Recommendation systems are becoming increasingly important in today’s extremely busy world. People are always short on time with the myriad tasks they need to accomplish in the limited time span. It is a subclass of information filtering systems that seek to predict the rating or the preference a user might give to an item. In simple words, it is an algorithm that suggests relevant items to users. Therefore, the recommendation systems are important as they help them make the right choices without having to expend their cognitive resources.
Example:
- In the case of Netflix -> which movie to watch
- In the case of e-commerce websites/apps -> which product to buy
- In the case of e-reader apps (eg: Kindle) -> which book to read, and much more
The purpose of a recommendation system is basically to search for content that would be interesting to an individual. Moreover, it involves a number of factors to create personalised lists of useful and interesting content specific to each user. Recommendation systems are AI based algorithms that skim through all possible options and create a customized list of items that are interesting and relevant to an individual. These results are based on their profile, search/browsing history, what other people with similar traits/demographics are interested in, and how likely it is for the user to seek interest in similar content. This is achieved through predictive modeling and heuristics with the data available.
Content-based systems are the ones which use characteristic information and takes item attriubutes into consideration, for example, Twitter, Youtube, etc. Basically for a content based recommender system, the customized list of recommendations is prepared using 'tags'. Tracking which song is a user listening to, genre of songs that a user most frequently listens to, and much more. Based on these details, features are embedded into one unit and some valuable keywords are extracted to form what we call as 'tags'. These systems make recommendations using users' item and profile features. They hypothesize that if a user was interested in an item in the past, they might seek similar interest in some related content in the future.
Collaborative filtering systems are the ones which are based on user-item interactions. The alogrithm clusters the users based on their similarity scores & interests. Collaborative filtering systems are based on the assumption that if a user likes item A and another user likes the same item A as well as another item B then the first user could also be interested in the second item (i.e. item B). In this way the recommender system can considering recommending item B to the user A. For example, when we shop on Amazon it recommends new products saying “Customers who bought this also bought”. There are two types under collaborative-based recommendation systems:
- User-Based Collaborative Filtering: Rating of the item is done using the rating of neighbouring users. It is based on the notion of users’ similarity.
- Item-Based Collaborative Filtering: Rating of the item is predicted using the user’s own rating on neighbouring items. It is based on the notion of item similarity.
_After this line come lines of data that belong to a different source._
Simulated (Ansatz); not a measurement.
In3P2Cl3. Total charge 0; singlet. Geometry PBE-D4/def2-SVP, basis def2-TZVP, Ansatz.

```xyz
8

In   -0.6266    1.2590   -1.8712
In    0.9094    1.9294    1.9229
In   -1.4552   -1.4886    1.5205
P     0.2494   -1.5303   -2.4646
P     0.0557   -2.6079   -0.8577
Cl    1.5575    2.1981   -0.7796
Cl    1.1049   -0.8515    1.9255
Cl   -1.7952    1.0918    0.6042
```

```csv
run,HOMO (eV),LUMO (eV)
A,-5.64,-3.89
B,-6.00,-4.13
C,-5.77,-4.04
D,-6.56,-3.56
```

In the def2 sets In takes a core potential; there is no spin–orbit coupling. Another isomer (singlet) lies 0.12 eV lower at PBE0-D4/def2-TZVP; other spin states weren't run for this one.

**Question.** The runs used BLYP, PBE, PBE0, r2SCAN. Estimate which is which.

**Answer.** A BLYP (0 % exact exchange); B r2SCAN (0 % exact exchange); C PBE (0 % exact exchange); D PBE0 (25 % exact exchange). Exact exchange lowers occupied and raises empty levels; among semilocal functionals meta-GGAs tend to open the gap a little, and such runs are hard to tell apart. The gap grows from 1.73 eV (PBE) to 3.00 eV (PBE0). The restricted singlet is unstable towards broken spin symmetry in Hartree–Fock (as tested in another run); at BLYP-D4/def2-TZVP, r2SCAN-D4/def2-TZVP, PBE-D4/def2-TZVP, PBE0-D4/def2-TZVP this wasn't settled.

Hybrid systems are the ones which combine both types of information with the aim of avoiding problems that are generated when working with just one kind of these recommendation systems.
The project highlights a streamlit web application that can recommend various kinds of similar movies based on an users' interest. It is basically a content-based recommendation system using machine learning wherein the recommender model is feeding back atmost atmost 6 recommended movies based on users' chocie. Users will be requested to type/select a movie based on their interest and the recommender system would help suggest back a list of movies similar to the one selected by the user. The final deployment of the web application has been implemented on Heroku.
We have used the dataset from TMDB. The Movie Database (TMDB) is a community built movie and TV database. The platform consists of around 5000 movies and associated details. The dataset is available on Kaggle.
** Click here to run the application live on server
- Cosine Similarity is a metric that allows us to measure the similarity between two/multiple entities
- In order to demonstrate cosine similarity function we need vectors arranged as a numpy array
- Once we have vectors, we can call cosine_similarity() function by passing both vectors
- This will calculate the cosine similarity between these two vectors
- The value/similarity score ranges between [0,1] -- if it is 0 then both vectors are completely different (i.e. no similarity) while if the value is 1, the vectors are strongly correlated with each other (i.e. completely similar)
- Based on user's request a movie is provided as an input to the function
- Now we need to fetch the index value for this movie and store it under a variable
- Based on the index value, we then need to check for the similarity scores for this movie against other movies
- Once the similarity array for that particular movie has been identified, we need to sort the distances in decreasing order
- Meanwhile while sorting the distances we also need to hold the index position for our requested movie so that the sorted values don't mismatch
for example:
- for 'Avatar' --> cosine distance = 1 against itself
- for 'Avatar' --> cosine distance = 0.08226127 against movie_2
- for 'Avatar' --> cosine distance = 0.0860309 against movie_3
- so while sorting results will follow up as: [1, 0.0860309, 0.08226127]
- however, we have our movies in the sequence: [movie_1, movie_2, movie_3]
- but the correct sequence should be: [movie_1, movie_3, movie_2] (based on distance)
So we need to ensure that the index position is not lost while sorting the distance values and for this we would be using the enumerate() functionality and transform it into a list.
We need 4 files as stated below with regards to the final step of deploying our application over Heroku:
- procfile - this file houses the command required for running our streamlit application over Heroku's server
- setup.sh - this is a batch file consisting of OS related commands specific to the directory
- .gitignore - this file consists of the names of files and folders that we want to ignore from uploading over the server
- requirements.txt - this file consists of a list of libraries that are required for the project to run on the server
- The similarity_check.pkl file that houses the distance between movies (vectors) arranged in an array, has a file size greater than 100 MB. I have used the LFS Git Extension for versioning this large file. However, as Heroku doesn't support for LFS objects, the app deployment process failed multiple times during the initial stage.
So in that case, consider using config vars option available under Heroku server. Heroku lets us externalise configuration i.e., storing data such as encryption keys or external resource addresses in config vars, and later at runtime, these config vars are exposed as environment variables to the application. We need to create a key-value pair under the Heroku server and have it configured as environment variable to the application using a PAT (personal access token) generated inside our GitHub account. This will enable uploading the LFS objects on the server and the deployment will be executed successfully.
- With regards to the requirements.txt file, initially I had run the pip freeze -> requirements.txt code under the terminal which listed out all the libraries that would be used in running the app on the server under a file named requirements.txt. However, while pushing the changes to the server, there was some error wherein the libraries failed to upload on the server owing to the requirement for a different version of Python for few of these libraries, other than the one being used in this project.
So in that case, consider modifying 'requirements.txt' file by removing all the libraries and mentioning only those libraries that have been imported under the 'app.py' file (without mentioning the respective versions). With this, Heroku automatically decides which version is required for the installation of all the libraries over the server.